RMwhittlematern: Whittle-Matern Covariance Model

Description

RMmatern is a stationary isotropic covariance model belonging to the Matern family. The corresponding covariance function only depends on the distance $r \ge 0$ between two points.

The Whittle model is given by $$C(r)=W_{\nu}(r)=2^{1- \nu} \Gamma(\nu)^{-1}r^{\nu}K_{\nu}(r)$$ where $\nu > 0$ and $K_\nu$ is the modified Bessel function of second kind.
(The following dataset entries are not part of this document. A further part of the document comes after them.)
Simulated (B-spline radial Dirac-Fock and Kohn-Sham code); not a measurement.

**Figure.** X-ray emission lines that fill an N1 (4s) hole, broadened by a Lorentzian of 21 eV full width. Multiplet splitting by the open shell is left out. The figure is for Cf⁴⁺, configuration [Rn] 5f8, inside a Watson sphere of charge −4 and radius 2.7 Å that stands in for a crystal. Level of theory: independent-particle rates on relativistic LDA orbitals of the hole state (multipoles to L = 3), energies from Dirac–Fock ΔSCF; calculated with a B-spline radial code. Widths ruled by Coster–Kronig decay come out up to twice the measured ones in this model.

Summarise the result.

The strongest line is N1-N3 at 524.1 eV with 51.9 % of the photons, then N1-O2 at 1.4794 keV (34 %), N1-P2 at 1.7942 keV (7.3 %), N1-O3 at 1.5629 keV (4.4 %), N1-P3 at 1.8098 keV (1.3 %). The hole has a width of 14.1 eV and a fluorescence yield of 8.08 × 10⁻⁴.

The Matern model is given by $$C(r) = \frac{2^{1-\nu}}{\Gamma(\nu)} (\sqrt{2\nu}r)^\nu K_\nu(\sqrt{2\nu}r)$$

Usage

RMwhittle(nu, notinvnu, var, scale, Aniso, proj)
RMmatern(nu, notinvnu, var, scale, Aniso, proj)

Arguments

a numerical value called “smoothness parameter”; should be greater than 0.

notinvnu

logical, if not given the model is defined as above. (default). See the Notes.

var,scale,Aniso,proj

optional arguments; same meaning for any RMmodel. If not passed, the above covariance function remains unmodified.

Value

The function return an object of class RMmodel

Details

RMwhittle and RMmatern are two alternative parametrizations of the same covariance function. The Matern model should be preferred as this model seperates the effects of scaling parameter and the shape parameter.

This Whittle-Matern model is the model of choice if the smoothness of a random field is to be parametrized: the sample paths of a Gaussian random field with this covariance structure are $m$ times differentiable if and only if $\nu > m$ (see Gelfand et al., 2010, p. 24).

Furthermore, the fractal dimension (see also RFfractaldim) D of the Gaussian sample paths is determined by $\nu$: we have $$D = d + 1 - \nu, \nu \in (0,1)$$ and $D = d$ for $\nu > 1$ where $d$ is the dimension of the random field (see Stein, 1999, p. 32).

If $\nu=0.5$ the Matern model equals RMexp.

For $\nu$ tending to $\infty$ a rescaled Gaussian model RMgauss appears as limit of the Matern model.

For generalisations see section ‘seealso’.

References

Covariance function

Chiles, J.-P. and Delfiner, P. (1999) Geostatistics. Modeling Spatial Uncertainty. New York: Wiley.
Gelfand, A. E., Diggle, P., Fuentes, M. and Guttorp, P. (eds.) (2010) Handbook of Spatial Statistics. Boca Raton: Chapman & Hall/CRL.
Guttorp, P. and Gneiting, T. (2006) Studies in the history of probability and statistics. XLIX. On the Matern correlation family. Biometrika 93, 989--995.
Handcock, M. S. and Wallis, J. R. (1994) An approach to statistical spatio-temporal modeling of meteorological fields. JASA 89, 368--378.
Stein, M. L. (1999) Interpolation of Spatial Data -- Some Theory for Kriging. New York: Springer.

Tail correlation function (for $0 < \nu \le 1/2$)

Strokorb, K., Ballani, F., and Schlather, M. (2014) Tail correlation functions of max-stable processes: Construction principles, recovery and diversity of some mixing max-stable processes with identical TCF. Extremes, Submitted.

Examples

Run this code

RFoptions(seed=0) ## *ANY* simulation will have the random seed 0; set
##                   RFoptions(seed=NA) to make them all random again

x <- seq(0, 1, len=100)
model <- RMwhittle(nu=1, Aniso=matrix(nc=2, c(1.5, 3, -3, 4)))
plot(model, dim=2, xlim=c(-1,1))
z <- RFsimulate(model=model, x, x)
plot(z)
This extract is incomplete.